An undercover police officer has accused a colleague of fathering a child with a campaigner who was part of a leftwing group, a public inquiry has heard.
Malcolm Shearing, an undercover officer who infiltrated revolutionary communist groups, has blown the whistle on his colleague, saying he is “certain” that he is telling the truth.
The claim is denied by the colleague, known as Alan Bond, who also infiltrated leftwing campaigners.
It appears that the woman has apparently not been traced and is unaware of the claim.
If true, the child would be the fourth born out of a relationship between a woman and an undercover police officer formed while on deployment infiltrating political movements.
The accusation has been made at the public inquiry that is scrutinising the conduct of about 139 undercover officers who spied on more than 1,000 political groups since 1968.
The inquiry is looking at how the undercover officers regularly deceived women into sexual relationships, often lasting years, while hiding their real identities from them.

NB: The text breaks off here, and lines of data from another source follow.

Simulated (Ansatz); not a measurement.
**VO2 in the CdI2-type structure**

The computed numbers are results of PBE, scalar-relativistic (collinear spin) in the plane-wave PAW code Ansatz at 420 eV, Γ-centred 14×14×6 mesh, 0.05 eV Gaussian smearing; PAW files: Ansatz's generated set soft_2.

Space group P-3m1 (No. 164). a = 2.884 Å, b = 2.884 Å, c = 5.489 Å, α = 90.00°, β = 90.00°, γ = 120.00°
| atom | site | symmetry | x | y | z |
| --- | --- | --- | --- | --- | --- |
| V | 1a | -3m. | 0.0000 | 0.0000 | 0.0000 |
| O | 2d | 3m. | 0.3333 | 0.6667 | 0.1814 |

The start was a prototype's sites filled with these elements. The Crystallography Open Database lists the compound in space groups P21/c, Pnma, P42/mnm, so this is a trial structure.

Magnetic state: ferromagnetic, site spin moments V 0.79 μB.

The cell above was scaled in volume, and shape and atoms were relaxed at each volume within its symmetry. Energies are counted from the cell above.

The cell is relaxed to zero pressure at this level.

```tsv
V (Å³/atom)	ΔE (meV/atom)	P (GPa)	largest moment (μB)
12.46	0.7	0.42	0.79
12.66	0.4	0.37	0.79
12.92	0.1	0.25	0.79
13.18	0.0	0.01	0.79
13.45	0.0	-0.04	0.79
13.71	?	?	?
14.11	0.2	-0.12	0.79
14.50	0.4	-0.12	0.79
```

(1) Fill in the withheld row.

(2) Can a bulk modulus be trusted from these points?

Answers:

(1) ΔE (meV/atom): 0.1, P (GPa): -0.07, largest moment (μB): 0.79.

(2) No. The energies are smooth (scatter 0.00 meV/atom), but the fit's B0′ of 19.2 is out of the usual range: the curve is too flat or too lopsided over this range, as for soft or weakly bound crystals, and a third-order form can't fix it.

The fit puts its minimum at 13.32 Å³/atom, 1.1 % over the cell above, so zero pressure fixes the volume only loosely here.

One woman, known as Jacqui, described how she had been deeply traumatised after discovering more than 20 years after the birth of her child that the father, Bob Lambert, was an undercover officer sent to spy on campaigners.
On Thursday, the inquiry heard how Shearing came forward unprompted to make the accusation against his colleague. He said he did not “relish” becoming a whistleblower, but had decided to tell the truth.
Shearing spent four years undercover in the early 1980s. Bond was undercover for three years during the same period, spying on the Socialist Workers party. Both worked for a highly secretive Metropolitan police unit, the Special Demonstration Squad (SDS), which spied on mainly leftwing and progressive activists.
Shearing said that during their deployments, he and Bond had gone for a drink in a pub when Bond “volunteered” that he had fathered a child. Shearing asked if the mother was an activist whom he had met with Bond months earlier while selling leftwing newspapers outside Brixton underground station in London, and Bond replied that she was, according to Shearing.
Shearing said he was “dumbfounded”, adding that since then, he had thought about the woman who was never going to know the true identity of the father of her child.
He also said Bond gave him the impression during another conversation that he had fathered the child.
Bond, who has denied the allegation, is too ill to give evidence. He has admitted having a “one-night stand” with a different woman while undercover.
Shearing said he believed others within the unit knew about the claim. He recalled a conversation with another SDS undercover officer in a pub about what they would do at the end of their deployments. He said the officer “said words to the effect of, ‘well, at least you don’t have to … worry about a baby as [Bond] does’”. This is denied by the other officer.
The inquiry heard that Carlo Neri, an SDS undercover officer who spied on leftwing campaigners in the early 2000s, was also aware of the claim. Bond returned to the SDS in the 1990s as a manager for three years.
The Metropolitan police have apologised to the women for the “deceitful, abusive and manipulative” relationships. The force has admitted that amid a widespread culture of sexism and misogyny, the managers of the undercover officers had failed to prevent the relationships from happening.